The Sunday Mail
The global development discourse has over the past few years taken a deliberate focus on marginalised groups, particularly youths.
International trade discussions are also increasingly focusing on including youths and women; more so, in developing countries, where governments are seized with the need to promote economic empowerment through employment creation.
Burgeoning youth populations in Africa make it imperative to consider youth involvement in actively growing exports.
According to the United Nations, Africa has the fastest growing youth population in the world, with approximately 60 percent of its population under the age of 24.
A paper written by the International Trade Centre (ITC) titled “Empowering youth for sustainable trade” states that “a focus on youth in trade is particularly relevant today, given that young people account for a large and growing proportion of the population in many developing countries.”
Most young people are increasingly showing interest and venturing into sectors such as agriculture and agro-processing that perform well on the export market.
There is room to capitalise on this momentum as some of the youth-led businesses have been performing well on the local market and showing encouraging potential to enter the export market.
To enable youths to contribute meaningfully to the development of local exports, there is need to promote small and medium enterprises (SMEs) as they account for the largest businesses owned by this segment.
SMEs contribute significantly to Zimbabwe’s economy and their development into viable enterprises requires that youths be equipped with appropriate skills and knowledge to turn their ventures into viable export businesses.
Capacity building of youth-led SMEs should focus on a number of areas.
For example, there is room for technical interventions that would make it easy for youth-led businesses to penetrate the global market.
Engagements with most SMEs have revealed that most entrepreneurs are not conversant with business skills such as strategy development, creative design and use of technology to develop their exports and position themselves strategically in the global market.
Thus, capacity building can turn local firms into export businesses capable of creating employment opportunities and generating the much-needed foreign currency.
Information support is central in developing youth-led businesses.
Such enterprises are key to growing exports; therefore, keeping them informed of international trends and supporting them to establish their footprint in export markets should be prioritised.
The emergence of e-commerce has given youth-led businesses the platform to participate and survive global value chains.
It is now easy for local businesses to take their products to the world through the internet.
So, provision of ICT-based solutions will enable local youth-led businesses to connect with the rest of the world and allow them to learn from competition.
This way, small businesses will grow enough capacity to reach export markets based on informed decisions underlined by trending issues.
Tertiary Institutions also have a critical role in developing the human capital needed by youth-led exporting companies.
Curriculum in tertiary institutions needs to consider Government’s economic thrust so that programmes are developed to help the country realise its vision of an export-led economy.
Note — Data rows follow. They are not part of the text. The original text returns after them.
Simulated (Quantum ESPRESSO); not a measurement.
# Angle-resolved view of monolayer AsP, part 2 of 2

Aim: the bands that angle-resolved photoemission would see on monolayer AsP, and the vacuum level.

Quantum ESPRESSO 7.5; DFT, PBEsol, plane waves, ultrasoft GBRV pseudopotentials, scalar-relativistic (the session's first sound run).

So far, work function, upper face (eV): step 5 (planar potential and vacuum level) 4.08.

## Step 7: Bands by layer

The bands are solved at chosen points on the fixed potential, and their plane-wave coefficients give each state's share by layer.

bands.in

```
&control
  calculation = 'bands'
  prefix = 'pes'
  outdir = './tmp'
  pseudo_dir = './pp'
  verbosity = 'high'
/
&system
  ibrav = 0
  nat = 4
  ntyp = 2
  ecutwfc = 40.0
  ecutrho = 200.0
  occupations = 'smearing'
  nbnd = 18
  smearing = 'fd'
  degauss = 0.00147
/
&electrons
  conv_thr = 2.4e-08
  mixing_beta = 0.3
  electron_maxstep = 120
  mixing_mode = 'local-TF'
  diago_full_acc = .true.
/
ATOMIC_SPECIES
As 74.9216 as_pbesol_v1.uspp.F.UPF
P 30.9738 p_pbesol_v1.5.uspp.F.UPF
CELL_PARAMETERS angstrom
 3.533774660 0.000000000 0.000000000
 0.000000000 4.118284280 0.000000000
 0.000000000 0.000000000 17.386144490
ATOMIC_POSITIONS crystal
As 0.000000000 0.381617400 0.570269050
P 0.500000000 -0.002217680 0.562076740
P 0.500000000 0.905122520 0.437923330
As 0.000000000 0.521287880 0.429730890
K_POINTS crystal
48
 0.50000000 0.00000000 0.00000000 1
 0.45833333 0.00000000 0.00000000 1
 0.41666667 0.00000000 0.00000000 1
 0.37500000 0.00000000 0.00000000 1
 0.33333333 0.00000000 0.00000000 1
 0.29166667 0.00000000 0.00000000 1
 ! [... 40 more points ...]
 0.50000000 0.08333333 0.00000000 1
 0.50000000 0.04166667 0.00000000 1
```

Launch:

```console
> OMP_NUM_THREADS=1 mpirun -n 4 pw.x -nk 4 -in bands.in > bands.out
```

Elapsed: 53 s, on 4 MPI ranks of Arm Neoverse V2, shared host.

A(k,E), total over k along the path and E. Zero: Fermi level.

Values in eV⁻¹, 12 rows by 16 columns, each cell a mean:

ZimTrade, the national trade development and promotion organisation, has been engaging tertiary institutions to ensure the current curriculum includes practical and relevant modules linked to export development.
For example, seminars have been held with local universities such as National University of Science and Technology, and Midlands State University, where lecturers and exporters exchanged information on best approaches to prepare young people on exports.
The incubation hubs being established in most tertiary institutions are a good starting point as they are capable of spawning youth-led start-ups.
With enough nurturing, these can be strong SMEs that will contribute to the country’s export earnings.
As development of youth-led businesses take shape, there is need to address challenges that continuously affect the development of small businesses.
Youths are increasingly facing difficulties accessing finance, management skills, infrastructure and other support services to enable them to compete with established companies.
Financial institutions should, therefore, provide funding facilities tailored for youth-led SMEs.
Conventional funding options often require collateral, making it difficult for young people to get funding.
In addition, young people can also be organised into productive groups, where they can contribute to logistics and other costs that would strengthen their capacity to export.
Learning from other countries such as Rwanda, who have managed to tap into opportunities presented by young people, there is room for Zimbabwe to harness this potential for export growth.
Rwanda ranks high in the terms of ease of doing business and has been driving youth innovation as part of its export growth initiative.
It is now easy for young people to start businesses with government support in Rwanda, and the export environment is convenient for small businesses to thrive.
Some of the private sector initiatives targeting development of youth-led businesses in Rwanda include the KBC Foundation’s 2jiajiri programme, which is implemented in partnership with the National Youth Council of Rwanda.
The 2jiajiri programme, which focus on skills training, is complemented by mentorship and networking opportunities.
Promising young people are awarded with seed capital to start their own business projects.
Such programmes are witnessing a rise in youth-led businesses in Rwanda, which, if nurtured well, could contribute immensely to the country’s export growth.
Further to this, Rwanda established the Rwanda Youth in Agribusiness Forum (RYAF) in 2016 to promote, inform, advocate and mobilise youth in agribusiness, leveraging on support and facilitation from stakeholders.
The youth forum focuses on inclusive development and at the same time creates a platform for young people to grow their agro-based businesses.
Such initiatives are important as they allow government to transform ideas into viable businesses that can help grow the economy and boost exports.
Allan Majuru is ZimTrade’s chief executive officer.